But the real, or at least the most culturally important reason, is the loss of a certain archetype of American life. A glance at the “homey” details in Hirsch’s travelogue gives us some clues.

Diana is a real pistol. In addition to teaching and travelling, she grinds her own corn, roasts her own coffee beans, and shops at the local market, though the native’s viands are often not good enough (“They have no taste!” she scoffs at one vendor).

Her house is surrounded by a “mess” of trees, chilies, and herbs: “This is a mess. This is how I like it; nature interspersed with things to eat.” She is full of opinions, and not shy to offer them, often at the top of her lungs:

“The Spanish f—-ed everything up! The only thing they did right was seduce the pig.”

“You want to start by flavoring the oil. Flavor! At every stage, flavor!”

“People cook the shrimp too much and never cook the sauce enough.”

“They add so much chili it burns your mouth. There’s a type of bravado around how much you can handle. But that is a palate killer.”

And there’s plenty of mezcal, which he “is quick to press on – not offer – her guests.” But she must restrict herself: “I only allow myself two ounces a week. There’s nothing worse than these funky old ladies who have hit the bottle.”

She may not be a “funky old lady,” but she is, in fact, a Tough Old Bird, scrawny and beaky,[8] ready to have her neck wrung and then dropped into a pot of coq au vin. Think Vanessa Redgrave as suffragist Olive Chancellor in The Bostonians [7] (1984),[9] or Amanda Plummer as Honey Bunny [8] in Pulp Fiction [9] (minus Pumpkin, of course).

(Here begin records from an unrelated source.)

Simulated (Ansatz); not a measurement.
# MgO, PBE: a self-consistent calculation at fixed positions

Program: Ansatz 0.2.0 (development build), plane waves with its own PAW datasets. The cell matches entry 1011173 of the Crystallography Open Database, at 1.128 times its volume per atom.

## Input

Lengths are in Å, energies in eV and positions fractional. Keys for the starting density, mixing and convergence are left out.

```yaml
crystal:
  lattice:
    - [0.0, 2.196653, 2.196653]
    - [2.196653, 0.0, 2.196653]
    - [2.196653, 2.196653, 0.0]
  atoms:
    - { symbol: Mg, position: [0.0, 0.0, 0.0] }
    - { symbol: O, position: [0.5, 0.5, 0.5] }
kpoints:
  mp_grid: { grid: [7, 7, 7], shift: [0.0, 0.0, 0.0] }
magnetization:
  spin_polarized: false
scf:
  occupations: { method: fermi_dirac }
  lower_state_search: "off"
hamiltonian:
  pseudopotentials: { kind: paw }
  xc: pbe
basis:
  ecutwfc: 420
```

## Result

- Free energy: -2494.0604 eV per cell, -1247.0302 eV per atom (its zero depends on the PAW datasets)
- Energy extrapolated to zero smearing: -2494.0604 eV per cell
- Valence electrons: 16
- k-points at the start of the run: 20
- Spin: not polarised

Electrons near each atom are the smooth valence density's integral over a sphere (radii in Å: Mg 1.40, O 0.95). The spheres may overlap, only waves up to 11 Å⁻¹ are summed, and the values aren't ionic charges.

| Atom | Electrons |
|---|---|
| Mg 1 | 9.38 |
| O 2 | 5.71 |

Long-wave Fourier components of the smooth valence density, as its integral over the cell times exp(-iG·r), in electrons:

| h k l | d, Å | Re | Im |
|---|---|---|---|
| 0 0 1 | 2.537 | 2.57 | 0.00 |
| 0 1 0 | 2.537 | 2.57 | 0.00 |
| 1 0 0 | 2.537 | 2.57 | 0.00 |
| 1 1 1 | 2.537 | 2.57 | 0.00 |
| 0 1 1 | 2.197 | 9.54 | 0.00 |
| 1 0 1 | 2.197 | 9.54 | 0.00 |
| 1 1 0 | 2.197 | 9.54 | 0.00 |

She crops up throughout Camille Paglia’s Sexual Personae [10] (Yale, 1990) – she is, indeed, Diana! – and Paglia is somewhat of one herself.[10] I suspect, and I suspect Paglia would agree, that though they were suffragette leaders, they have now, with the triumph of Second Wave Feminism, become angry, tenured Academic Lesbians and Gender Fluid Students demanding protection from micro-aggressions, and bitter Career Women wondering why that invisible glass ceiling is still keeping them in their place.

The Tough Old Bird often has a male counterpart – ironically, it’s the Academic or Career Woman who is companionless. He’s not so much Pumpkin to Honey Bunny as quiet and largely useless Pa Abner to Ma Abner (Appalachia), or Pa Kettle to Ma Kettle (rural Washington state).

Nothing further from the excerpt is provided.